FTP integration with Apex (PDF2XML vendor)
Hi @lathrops1 and @Kireev @John.kopanas
Proposal updated 10 Sept
- BCMS receives PDF submission by FTP (#570 and #571) or user upload in the UI
- Files are shown in the UI, assuming the minimum submission requirements are met. (See #438 (closed) for resolving submission errors.)
- If this is the first submission, BCMS creates an
vendor-meta.xml
file that's included in the package, example structure:
<?xml version="1.0" encoding="UTF-8"?>
<!DOCTYPE book-submit SYSTEM "books-submit-vendor.dtd">
<book-submit bcms-id="bcms319" job-id="438ab1" submission-type="chapter"
</book-submit>
- Files are packaged, the package is named in syntax
domain.bcmsid.timestamp
format - Files are posted to Apex FTP to
/ftp/APEX/new
, either by manual "Submit" button or automatically if coming from FTP without errors, according the folder structure here - Apex picks up package and does conversion work
- Apex posts completed package (named in a syntax of their choice) to
/ftp/APEX/done
, according the folder structure here - NCBI polls the FTP site and sends json notification to Coko in format agreed in #566 (closed).

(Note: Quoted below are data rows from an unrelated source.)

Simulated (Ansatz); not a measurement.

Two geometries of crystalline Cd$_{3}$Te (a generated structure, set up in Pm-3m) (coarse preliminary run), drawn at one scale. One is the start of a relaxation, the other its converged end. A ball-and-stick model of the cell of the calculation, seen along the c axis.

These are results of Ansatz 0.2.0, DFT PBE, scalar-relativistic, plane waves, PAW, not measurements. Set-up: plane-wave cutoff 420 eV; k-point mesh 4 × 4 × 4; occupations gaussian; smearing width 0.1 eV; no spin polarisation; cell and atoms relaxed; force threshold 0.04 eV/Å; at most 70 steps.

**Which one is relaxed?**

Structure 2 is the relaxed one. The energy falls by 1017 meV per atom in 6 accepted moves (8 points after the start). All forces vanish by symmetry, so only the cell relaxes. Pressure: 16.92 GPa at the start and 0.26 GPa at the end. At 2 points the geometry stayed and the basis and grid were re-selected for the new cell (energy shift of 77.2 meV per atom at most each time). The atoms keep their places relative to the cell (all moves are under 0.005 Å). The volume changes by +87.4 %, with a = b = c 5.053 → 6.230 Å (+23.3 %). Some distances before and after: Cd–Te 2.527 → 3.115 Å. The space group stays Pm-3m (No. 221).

- If package is chapter, BCMS writes book metadata into chapter.xml
- If book belongs to collection, BCMS writes collection-meta into chapter.xml or wholebook.xml file
- BCMS posts package to Load to PMC
- NCBI reports errors or successful preview in kafka notification as done for word and xml workflows.
Package to Apex from BCMS
Sample package: BCMS-to-APEX-sample.zip
Source Files uploaded to "source or "book component" section, corresponding to manifest file types:
- book OR hybrid
- chapter OR manuscript OR prepub
- fm
- part
- addendum
- appendix
Suppl Files uploaded to "Supplementary" section, corresponding to manifest file types:
- supplement: files that are linked in the source document
Metadata Content added in the metadata UI of the relevant book, corresponding to manifest file types:
- cover
And:
- Book meta in json
- Collection meta in json
- settings in json
Notes:
- If there is no book cover in book Meta UI AND the book belongs to a collection that has a setting “copy cover to all books”, then include the collection cover in this folder. (Note: A simpler implementation may be to always copy collection cover to book metadata UI whenever a book is submitted to a collection with this setting).
- If no cover image is supplied, Apex extracts from source PDF.
- Book Meta and Collection Meta: To be determined which fields specifically (Dione is reviewing info provided by Stacy)
Support Files uploaded to "Support" section, corresponding to FTP file types:
- meta.xml file
- alt-text
- notes
- source: for any other source material, such as: Word version of the PDF containing images to be extracted by APEX
And:
- vendor-meta.xml (files created by Coko which must must not be edited or deleted)
Package from Apex to NCBI to BCMS
Sample package (empty except for the required vendor-meta.xml): APEX-to-NCBI-to-BCMS-sample.zip
Converted Containing one converted xml file
Folder: Bookshelf Display PDFs Containing the source PDFs that have been renamed by the vendor as follows:
- book PDF: Book
domain name
- chapter PDF:
chapter id
These are send to Load to PMC and displayed as a download on the Bookshelf website.
Folder: Metadata Contains a cover image only in the case where the image has been extracted from the source PDF. No metadata is sent back from Apex:
- Wholebook use case: Any metadata sent to Apex is written into the metadata node in the wholebook.xml
- Chapter use case: BCMS writes Book metadata from UI into chapter.xml file prior to load to PMC
Folder: Suppl Contains only suppl files that have been created by Apex. These must be named according to NCBI's submission file naming specs.
Folder: Images Contains the images extracted from Source and referenced in the converted xml.
Folder: Support The vendor-meta.xml file that was provided. Apex should not edit this file as this may lead to submission errors.